Closeup of Stevie Wonder’s Hotter Than July album cover and CD with Music of My mind album cover in background

For my 11th birthday in 1981, my Godparents gave me my first album. It was Stevie Wonder’s Hotter Than July.1 I loved every song on that album, but none stood out like Happy Birthday,2> a song Wonder penned in honor of Martin Luther King Jr., celebrating and campaigning to make King's birthday, January 15, a national holiday.

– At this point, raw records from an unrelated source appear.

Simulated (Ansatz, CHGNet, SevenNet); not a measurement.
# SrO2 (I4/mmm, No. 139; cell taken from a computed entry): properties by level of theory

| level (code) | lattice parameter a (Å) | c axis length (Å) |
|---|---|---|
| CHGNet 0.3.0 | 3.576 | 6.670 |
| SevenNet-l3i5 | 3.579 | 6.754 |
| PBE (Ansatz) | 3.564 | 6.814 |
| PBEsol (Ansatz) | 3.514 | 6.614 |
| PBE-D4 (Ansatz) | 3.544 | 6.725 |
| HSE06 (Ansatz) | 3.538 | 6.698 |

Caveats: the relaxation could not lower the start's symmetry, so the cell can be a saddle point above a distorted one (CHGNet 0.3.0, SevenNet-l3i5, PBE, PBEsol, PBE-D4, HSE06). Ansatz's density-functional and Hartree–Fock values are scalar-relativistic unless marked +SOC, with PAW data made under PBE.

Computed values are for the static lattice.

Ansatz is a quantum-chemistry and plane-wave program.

Carefully laying the needle down on the spinning record, I listened as Wonder taught about the opposition to honor King. He sang:

I just never understood
How a man who died for good
Could not have a day that would
Be set aside for his recognition

Because it should never be
Just because some cannot see
The dream as clear as he
That they should make it become an illusion

And we all know everything
That he stood for time will bring
For in peace, our hearts will sing
Thanks to Martin Luther King3

It was such a simple song delivered in a way that only Stevie Wonder could. I read each word on the album jacket and began singing along with it, becoming more and more excited about all that I knew about Martin Luther King Jr. at that time. I knew that he started his nonviolent end to segregation campaign in my birthplace of Albany, Georgia, leading up to the successful Birmingham Campaign.4 I sang out with pride, “Happy Birthday to ya!” As the music played on, I listened intently as Wonder preached:

The time is overdue
For people like me and you
Who know the way to truth
Is love and unity to all God's children5

“Yes,” I thought, “he is worthy to be celebrated,” as I sat comfortably in my middle-class home, safe and secure knowing my worth and value to the society and culture my people built, despite all they endured. With gratitude, I celebrated MLK’s birth, jumping, dancing, and singing in my bedroom on that hot day in June.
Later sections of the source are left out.